Example 2: Analytics on JSONB array data
Once expanded into rows, JSONB array data can be aggregated with standard SQL:
-- Tag frequency: which tags appear most across all articles?
SELECT
tag.value #>> '{}' AS tag,
COUNT(*) AS article_count,
STRING_AGG(a.title, ', ' ORDER BY a.published_at) AS articles
FROM articles a,
LATERAL jsonb_array_elements(a.tags) AS tag(value)
GROUP BY tag
ORDER BY article_count DESC;
-- Co-occurrence: which tags appear together most often?
WITH tag_pairs AS (
SELECT
a.article_id,
t1.value #>> '{}' AS tag1,
t2.value #>> '{}' AS tag2
FROM articles a,
LATERAL jsonb_array_elements(a.tags) AS t1(value),
LATERAL jsonb_array_elements(a.tags) AS t2(value)
WHERE t1.value < t2.value -- avoid (a,b) and (b,a) duplicates and (a,a) self-pairs
)
SELECT tag1, tag2, COUNT(*) AS co_occurrences
FROM tag_pairs
GROUP BY tag1, tag2
ORDER BY co_occurrences DESC, tag1;
The self-join pattern LATERAL ... t1 CROSS JOIN LATERAL ... t2 on the same JSONB array produces all pairs from the array. The WHERE t1.value < t2.value filter ensures canonical ordering (smaller value first) to avoid counting (postgresql, analytics) and (analytics, postgresql) as separate pairs.
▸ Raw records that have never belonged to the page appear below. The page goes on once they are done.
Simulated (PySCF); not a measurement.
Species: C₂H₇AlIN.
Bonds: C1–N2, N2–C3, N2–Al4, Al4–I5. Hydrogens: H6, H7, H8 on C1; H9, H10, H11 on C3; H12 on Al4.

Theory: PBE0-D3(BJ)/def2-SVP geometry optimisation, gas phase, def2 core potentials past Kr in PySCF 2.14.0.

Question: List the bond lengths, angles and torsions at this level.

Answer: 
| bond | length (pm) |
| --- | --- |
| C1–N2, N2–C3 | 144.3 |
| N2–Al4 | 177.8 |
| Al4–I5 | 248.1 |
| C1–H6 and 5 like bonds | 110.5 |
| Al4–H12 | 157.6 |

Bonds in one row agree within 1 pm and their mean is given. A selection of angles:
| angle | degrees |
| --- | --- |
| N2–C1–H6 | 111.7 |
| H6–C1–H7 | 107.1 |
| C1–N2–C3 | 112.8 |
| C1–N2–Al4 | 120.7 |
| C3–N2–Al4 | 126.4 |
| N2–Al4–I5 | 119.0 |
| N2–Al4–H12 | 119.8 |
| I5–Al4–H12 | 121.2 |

Example 3: UNNEST with ORDINALITY for positional access
UNNEST WITH ORDINALITY gives you the position (1-based index) of each element — crucial for sequence analysis:
-- Example: event sequence stored as a JSONB array
CREATE TABLE IF NOT EXISTS user_sessions (
session_id TEXT PRIMARY KEY,
customer_id INT,
event_sequence JSONB -- ["page_view","product_view","add_to_cart","checkout","purchase"]
);
INSERT INTO user_sessions VALUES
('sess_001', 1, '["page_view","product_view","add_to_cart","purchase"]'),
('sess_002', 2, '["page_view","page_view","product_view","checkout","purchase"]'),
('sess_003', 3, '["page_view","product_view","product_view","add_to_cart"]'),
('sess_004', 4, '["page_view","purchase"]')
ON CONFLICT (session_id) DO NOTHING;
-- Expand sequence with position
SELECT
us.session_id,
us.customer_id,
step_num,
event_type #>> '{}' AS event_type
FROM user_sessions us,
LATERAL jsonb_array_elements(us.event_sequence)
WITH ORDINALITY AS t(event_type, step_num)
ORDER BY us.session_id, step_num;
-- Find sessions where 'add_to_cart' happens before 'purchase'
WITH expanded AS (
SELECT
session_id,
event_type #>> '{}' AS event_type,
step_num
FROM user_sessions,
LATERAL jsonb_array_elements(event_sequence) WITH ORDINALITY AS t(event_type, step_num)
),
cart_and_purchase AS (
SELECT
session_id,
MIN(step_num) FILTER (WHERE event_type = 'add_to_cart') AS cart_step,
MIN(step_num) FILTER (WHERE event_type = 'purchase') AS purchase_step
FROM expanded
GROUP BY session_id
)
SELECT
session_id,
cart_step,
purchase_step,
CASE WHEN cart_step < purchase_step THEN 'Normal Path'
WHEN cart_step IS NULL THEN 'Direct Purchase (No Cart)'
WHEN purchase_step IS NULL THEN 'Abandoned'
ELSE 'Unusual Order'
END AS path_type
FROM cart_and_purchase;
Example 4: Native PostgreSQL arrays — UNNEST and ANY
For typed arrays (text[], integer[]), PostgreSQL native array operations are faster than JSONB:
-- Using native text arrays for tags (more efficient than JSONB arrays for simple lists)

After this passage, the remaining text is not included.